Posted on 06/27/2002 9:54:00 AM PDT by Jean S

The Ninth Circuit Court of Appeals is making headlines again. Ruling that the Pledge of Allegiance is unconstitutional is but one example of a larger problem--and a pattern of well-documented judicial inanity from that court. Here's an article from our March 25, 2002 issue that examines some other outrageous decisions as well as the causes of judicial activism in the 9th Circuit.

Rulings From the Rogue Court

Posted March 4, 2002

By Hans S. Nichols

Laurence Tribe may be the most liberal lawyer in America. Yet, at a Senate committee hearing in December, he warned of the "international embarrassment" that could befall the country if "some rather liberal judge out in the 9th Circuit" were to involve that court in prosecuting terrorists.

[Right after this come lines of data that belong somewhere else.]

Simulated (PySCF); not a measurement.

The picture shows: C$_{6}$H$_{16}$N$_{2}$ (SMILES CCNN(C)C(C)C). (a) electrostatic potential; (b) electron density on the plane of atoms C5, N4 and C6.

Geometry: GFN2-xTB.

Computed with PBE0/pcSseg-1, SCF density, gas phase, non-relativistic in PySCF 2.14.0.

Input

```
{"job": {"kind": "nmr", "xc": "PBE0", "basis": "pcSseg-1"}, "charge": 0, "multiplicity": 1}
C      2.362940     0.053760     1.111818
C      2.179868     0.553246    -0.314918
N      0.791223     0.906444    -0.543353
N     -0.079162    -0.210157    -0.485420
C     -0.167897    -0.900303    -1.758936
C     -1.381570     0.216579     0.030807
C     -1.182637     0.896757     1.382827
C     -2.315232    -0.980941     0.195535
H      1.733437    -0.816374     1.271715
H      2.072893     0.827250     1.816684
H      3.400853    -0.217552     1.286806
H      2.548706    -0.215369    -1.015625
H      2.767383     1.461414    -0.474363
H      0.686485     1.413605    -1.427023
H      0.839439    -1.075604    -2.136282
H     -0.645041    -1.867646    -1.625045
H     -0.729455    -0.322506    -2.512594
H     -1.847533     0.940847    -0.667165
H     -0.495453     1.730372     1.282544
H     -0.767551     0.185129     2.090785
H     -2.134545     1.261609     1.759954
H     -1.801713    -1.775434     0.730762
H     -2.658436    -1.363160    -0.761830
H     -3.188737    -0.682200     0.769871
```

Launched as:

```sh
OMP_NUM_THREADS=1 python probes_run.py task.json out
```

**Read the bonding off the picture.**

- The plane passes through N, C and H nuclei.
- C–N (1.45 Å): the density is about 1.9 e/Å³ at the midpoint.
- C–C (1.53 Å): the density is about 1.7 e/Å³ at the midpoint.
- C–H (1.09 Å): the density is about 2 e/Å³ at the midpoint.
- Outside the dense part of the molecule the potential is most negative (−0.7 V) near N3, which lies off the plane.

Tribe's comments caught the attention of top Bush officials and Republican senators. If someone such as Tribe, a Harvard law professor who suggested a "corrective election" on behalf of his client Al Gore, is offering such ready criticism of the 9th U.S. Circuit Court of Appeals, it's a dire sign indeed. The "runaway court" must have fallen off the left coast and into the Pacific.

Of course, geographically, the sprawling 9th Circuit long has been in the Pacific. It's also in the Rockies, notes Rep. Mike Simpson (R-Idaho), author of legislation to break the court into more manageable entities. Stretching from the Northern Marianas to Montana and from Alaska to Arizona, the 9th Circuit covers 38 percent of this country's landmass and houses 20 percent of its population. "It's clear that the 9th Circuit is far too large to respect what our Founding Fathers had in mind when they determined the size of the federal courts," Simpson tells Insight.

No one can dispute that the 9th Circuit is the largest in the country. What is contested, however, is just how much of a "rogue court" it is, if at all. Conservatives long have charged that its reversal rates by the Supreme Court are disproportionately higher than the other appeals courts. "Twenty percent of the American population lives in the circuit in which the rule of law is regularly being challenged by the issuance of activist opinions by ideologically driven federal judges," says Sen. Jeff Sessions (R-Ala.).

"How does the joke go?" asks Michael Horowitz, a judicial scholar at the Hudson Institute. "Judge, I'm appealing a ruling from the 9th Circuit, but I have other reasons as well."

That this circuit has become a judicial laughingstock might be treated as a mere oddity if there were a remedy in sight, say Republican aides, conservative activists and nonpartisan judicial scholars. The court may be in "La-La land," as Simpson puts it, but not everyone agrees with this characterization. Defenders explain its high reversal rate as part of the natural tension between the trial and appeals courts, claiming that this can have a positive impact on the rule of law.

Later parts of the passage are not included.